BeautifulSoup.find_all() method not working with namespaced tags

Question

I have encountered a very strange behaviour while working with BeautifulSoup today.

Let's have a look at a very simple html snippet:

<html><body><ix:nonfraction>lele</ix:nonfraction></body></html>

I am trying to get the content of the <ix:nonfraction> tag with BeautifulSoup.

Everything works fine when using the find method:

from bs4 import BeautifulSoup

html = "<html><body><ix:nonfraction>lele</ix:nonfraction></body></html>"

soup = BeautifulSoup(html, 'lxml') # The parser used here does not matter

soup.find('ix:nonfraction')

>>> <ix:nonfraction>lele</ix:nonfraction>

However, when trying to use the find_all method, I expect to have a list with this single element returned, which is not the case !

soup.find_all('ix:nonfraction')
>>> []

In fact, find_all seems to return an empty list everytime a colon is present in the tag I am searching for.

I have been able to reproduce the problem on two different computers.

Does anyone have an explanation, and more importantly, a workaround ? I need to use the find_all method simply because my actual case requires me to get all these tags on a whole html page.

Answer 1

The reason @yosemite_k's solution works is because in the source code of bs4, it's skipping a certain condition which causes this behavior. You can in fact do many variations which will produce this same result. Examples:

soup.find_all({"ix:nonfraction"})
soup.find_all('ix:nonfraction', limit=1)
soup.find_all('ix:nonfraction', text=True)

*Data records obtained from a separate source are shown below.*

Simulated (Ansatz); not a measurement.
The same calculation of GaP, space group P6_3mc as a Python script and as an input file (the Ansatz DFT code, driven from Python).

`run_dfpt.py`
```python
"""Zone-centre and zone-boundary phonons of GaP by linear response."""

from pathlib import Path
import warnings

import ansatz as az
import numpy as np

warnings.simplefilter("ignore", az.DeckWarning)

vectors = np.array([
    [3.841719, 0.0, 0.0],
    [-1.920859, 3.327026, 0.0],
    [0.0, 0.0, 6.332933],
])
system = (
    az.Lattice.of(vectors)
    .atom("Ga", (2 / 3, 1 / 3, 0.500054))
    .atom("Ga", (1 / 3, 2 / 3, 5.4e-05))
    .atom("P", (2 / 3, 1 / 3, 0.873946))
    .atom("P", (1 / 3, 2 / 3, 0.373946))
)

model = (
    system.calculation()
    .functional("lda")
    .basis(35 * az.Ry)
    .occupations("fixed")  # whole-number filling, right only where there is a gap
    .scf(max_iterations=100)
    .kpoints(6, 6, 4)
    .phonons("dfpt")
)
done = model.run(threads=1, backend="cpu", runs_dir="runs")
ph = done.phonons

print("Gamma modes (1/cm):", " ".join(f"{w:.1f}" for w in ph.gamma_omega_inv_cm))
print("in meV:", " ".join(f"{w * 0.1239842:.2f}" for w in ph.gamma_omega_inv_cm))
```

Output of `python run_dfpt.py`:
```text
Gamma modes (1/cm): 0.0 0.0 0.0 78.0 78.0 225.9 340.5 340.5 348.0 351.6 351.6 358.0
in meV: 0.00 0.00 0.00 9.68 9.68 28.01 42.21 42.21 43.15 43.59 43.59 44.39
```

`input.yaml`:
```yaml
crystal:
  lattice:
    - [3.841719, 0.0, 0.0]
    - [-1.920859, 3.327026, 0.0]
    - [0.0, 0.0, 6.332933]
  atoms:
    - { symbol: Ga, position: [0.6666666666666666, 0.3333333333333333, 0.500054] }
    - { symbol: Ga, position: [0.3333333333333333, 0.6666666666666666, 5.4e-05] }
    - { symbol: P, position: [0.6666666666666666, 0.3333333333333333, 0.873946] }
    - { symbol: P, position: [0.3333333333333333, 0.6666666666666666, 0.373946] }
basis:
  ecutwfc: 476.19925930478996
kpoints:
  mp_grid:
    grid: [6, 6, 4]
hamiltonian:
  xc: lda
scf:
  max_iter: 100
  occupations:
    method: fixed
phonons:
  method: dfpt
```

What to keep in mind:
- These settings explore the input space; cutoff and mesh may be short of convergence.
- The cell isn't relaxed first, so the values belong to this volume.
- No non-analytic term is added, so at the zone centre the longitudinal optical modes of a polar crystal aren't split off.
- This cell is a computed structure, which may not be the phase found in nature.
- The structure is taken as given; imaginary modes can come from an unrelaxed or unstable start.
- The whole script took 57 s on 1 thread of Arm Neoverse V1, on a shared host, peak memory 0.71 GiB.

Below is a snippet from the source code of beautifulsoup that shows what happens when you call find or find_all. You will see that find just calls find_all with limit=1. In _find_all it checks for a condition:

if text is None and not limit and not attrs and not kwargs:

If it hits that condition, then the it might eventually make it down to this condition:

# Optimization to find all tags with a given name.
if name.count(':') == 1:

If it makes it there, then it does a reassignment of name:

# This is a name with a prefix.
prefix, name = name.split(':', 1)

This is where you're behavior is different. As long as find_all doesn't meet any of the prior conditions, then you'll find the element.

beautifulsoup4==4.6.0

def find(self, name=None, attrs={}, recursive=True, text=None,
         **kwargs):
    """Return only the first child of this Tag matching the given
    criteria."""
    r = None
    l = self.find_all(name, attrs, recursive, text, 1, **kwargs)
    if l:
        r = l[0]
    return r
findChild = find

def find_all(self, name=None, attrs={}, recursive=True, text=None,
             limit=None, **kwargs):
    """Extracts a list of Tag objects that match the given
    criteria.  You can specify the name of the Tag and any
    attributes you want the Tag to have.

    The value of a key-value pair in the 'attrs' map can be a
    string, a list of strings, a regular expression object, or a
    callable that takes a string and returns whether or not the
    string matches for some custom definition of 'matches'. The
    same is true of the tag name."""

    generator = self.descendants
    if not recursive:
        generator = self.children
    return self._find_all(name, attrs, text, limit, generator, **kwargs)


def _find_all(self, name, attrs, text, limit, generator, **kwargs):
    "Iterates over a generator looking for things that match."

    if text is None and 'string' in kwargs:
        text = kwargs['string']
        del kwargs['string']

    if isinstance(name, SoupStrainer):
        strainer = name
    else:
        strainer = SoupStrainer(name, attrs, text, **kwargs)

    if text is None and not limit and not attrs and not kwargs:
        if name is True or name is None:
            # Optimization to find all tags.
            result = (element for element in generator
                      if isinstance(element, Tag))
            return ResultSet(strainer, result)
        elif isinstance(name, str):
            # Optimization to find all tags with a given name.
            if name.count(':') == 1:
                # This is a name with a prefix.
                prefix, name = name.split(':', 1)
            else:
                prefix = None
            result = (element for element in generator
                      if isinstance(element, Tag)
                        and element.name == name
                      and (prefix is None or element.prefix == prefix)
            )
            return ResultSet(strainer, result)
    results = ResultSet(strainer)
    while True:
        try:
            i = next(generator)
        except StopIteration:
            break
        if i:
            found = strainer.search(i)
            if found:
                results.append(found)
                if limit and len(results) >= limit:
                    break
    return results

Answer 2

leaving the tag name empty and using ix as attribute.

soup.find_all({"ix:nonfraction"}) 

works well

EDIT: 'ix:nonfraction' is not a tag name, so soup.find_all("ix:nonfraction") returned an empty list for a non existent tag.